By: rwessel (rwessel.delete@this.yahoo.com), March 5, 2021 8:48 am
Room: Moderated Discussions
Etienne Lorrain (etienne_lorrain.delete@this.yahoo.fr) on March 5, 2021 6:23 am wrote:
> Carson (carson.delete@this.example.edu) on March 5, 2021 2:31 am wrote:
> > Etienne Lorrain (etienne_lorrain.delete@this.yahoo.fr) on March 4, 2021 6:58 am wrote:
> > > You cannot "only initialising a page when it was allocated" because the BIOS do not allocate
> > > memory, it just tells you how much memory is available, and the concept of page is not known
> > > (no virtual memory at that point). Moreover the page size is decided by the OS, processor support
> > > different sizes. Moreover memory over 1 Megabyte was special, either EMS or XMS or HMA.

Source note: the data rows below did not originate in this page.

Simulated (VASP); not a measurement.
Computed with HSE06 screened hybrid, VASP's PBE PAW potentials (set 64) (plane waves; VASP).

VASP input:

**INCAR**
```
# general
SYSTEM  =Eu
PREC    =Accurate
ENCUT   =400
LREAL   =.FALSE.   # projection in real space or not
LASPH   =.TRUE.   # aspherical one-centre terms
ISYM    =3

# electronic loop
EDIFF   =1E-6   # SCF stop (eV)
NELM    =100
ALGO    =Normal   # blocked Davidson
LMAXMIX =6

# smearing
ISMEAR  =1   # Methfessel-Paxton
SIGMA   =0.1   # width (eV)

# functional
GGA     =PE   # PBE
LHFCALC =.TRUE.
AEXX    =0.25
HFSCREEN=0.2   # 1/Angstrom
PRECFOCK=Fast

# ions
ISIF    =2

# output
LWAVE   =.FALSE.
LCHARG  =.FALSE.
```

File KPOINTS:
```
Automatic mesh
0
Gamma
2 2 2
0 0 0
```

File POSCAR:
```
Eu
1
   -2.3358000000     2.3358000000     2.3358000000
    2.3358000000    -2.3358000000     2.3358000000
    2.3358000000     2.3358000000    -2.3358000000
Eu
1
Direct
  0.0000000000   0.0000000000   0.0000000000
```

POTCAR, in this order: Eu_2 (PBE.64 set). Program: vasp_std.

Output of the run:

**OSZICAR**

> > > And you could not modify DOS, proprietary software with no source.
> > > The real missing thing was (and still partly is) a proper DMA, able to send more than 64 Kbytes
> > > and able to access more than 1 Megabyte / 16 Mbytes with chipset recognition and NDA docs.
> >
> > These all seem like non-issues.
> >
> > For OSes which cannot handle uninitialized ECC, have a forward-compatibility flag somewhere
> > in the boot loader which means "I can handle uninitialized ECC". If it's not present, BIOS
> > clears memory before transferring to the boot loader. A chaining boot loader (LILO or whatever)
> > is required to do the same check on OSes is chain-loads. (By calling back into the BIOS which
> > has all the necessary code, so the chain loader doesn't suffer much code bloat.)
> >
> > For loaders which do support uninitialized ECC, a simple BIOS data structure (like the 0xE820 memory
> > map) describes the initialized parts, and there are BIOS calls to extend the initialized parts.
> >
>
> You make me feel old, that is bad on Friday -:)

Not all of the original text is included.